The Seismic Ruin
The man-made polder stretches until the horizon. No memory of a natural past can be seen. In this rational landscape, time does not seem to exist. Yet underneath the surface the landscape is changing. So far, 94 houses have collapsed and 410 more have been slowly crumbling under the strains of gas extraction by the NAM Company in Groningen. It is a silent struggle where the ruined farms are removed and nothing bears witness to the harm that is continually done.
My proposal would be to construct fragile brick structures that could act as seismic instruments, displaying the pressures that are put upon the land by their slow collapse. Initially, the structures would be build throughout the fields, as ghost farms, assuming the silhouette of the surrounding head-neck-rump farmhouses, and built with the bricks of those farms that have fallen. These heavy brick entities will loom in the distance. Up close, the walls would seem to be precious, marked with motifs of the regional Romano-Gothic churches that connect the landscape and its tradition to the metaphysical.
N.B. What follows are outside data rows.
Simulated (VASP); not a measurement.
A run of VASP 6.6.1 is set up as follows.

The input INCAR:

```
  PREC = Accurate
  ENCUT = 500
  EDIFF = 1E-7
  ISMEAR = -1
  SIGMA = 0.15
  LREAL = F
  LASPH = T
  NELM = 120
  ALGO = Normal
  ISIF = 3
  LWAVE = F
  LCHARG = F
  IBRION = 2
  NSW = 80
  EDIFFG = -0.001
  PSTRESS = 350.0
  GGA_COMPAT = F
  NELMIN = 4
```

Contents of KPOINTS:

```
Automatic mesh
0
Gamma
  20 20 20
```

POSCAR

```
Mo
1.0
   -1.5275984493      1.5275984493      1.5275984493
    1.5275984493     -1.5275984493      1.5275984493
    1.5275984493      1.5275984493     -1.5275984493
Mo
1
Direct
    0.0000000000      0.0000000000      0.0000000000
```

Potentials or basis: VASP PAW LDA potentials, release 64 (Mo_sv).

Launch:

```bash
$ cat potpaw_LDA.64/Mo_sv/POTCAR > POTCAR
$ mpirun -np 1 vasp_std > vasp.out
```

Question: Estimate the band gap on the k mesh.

In a traditional landscapist sense one would create a section of cultivated land in the midst of the uninhabited nature around. Yet here in the polder, where the cultivation is all around, a reverse approach might be better suited: a piece of unbridled nature contained within the order all around. When collapsed, these ruins would function as fragments of crude nature; as places to get away from the dominant trajectories of control. The ruins allow us to trace the passing of time and display this recent history. Looking across the fields, these mountains of bricks could even have been here before.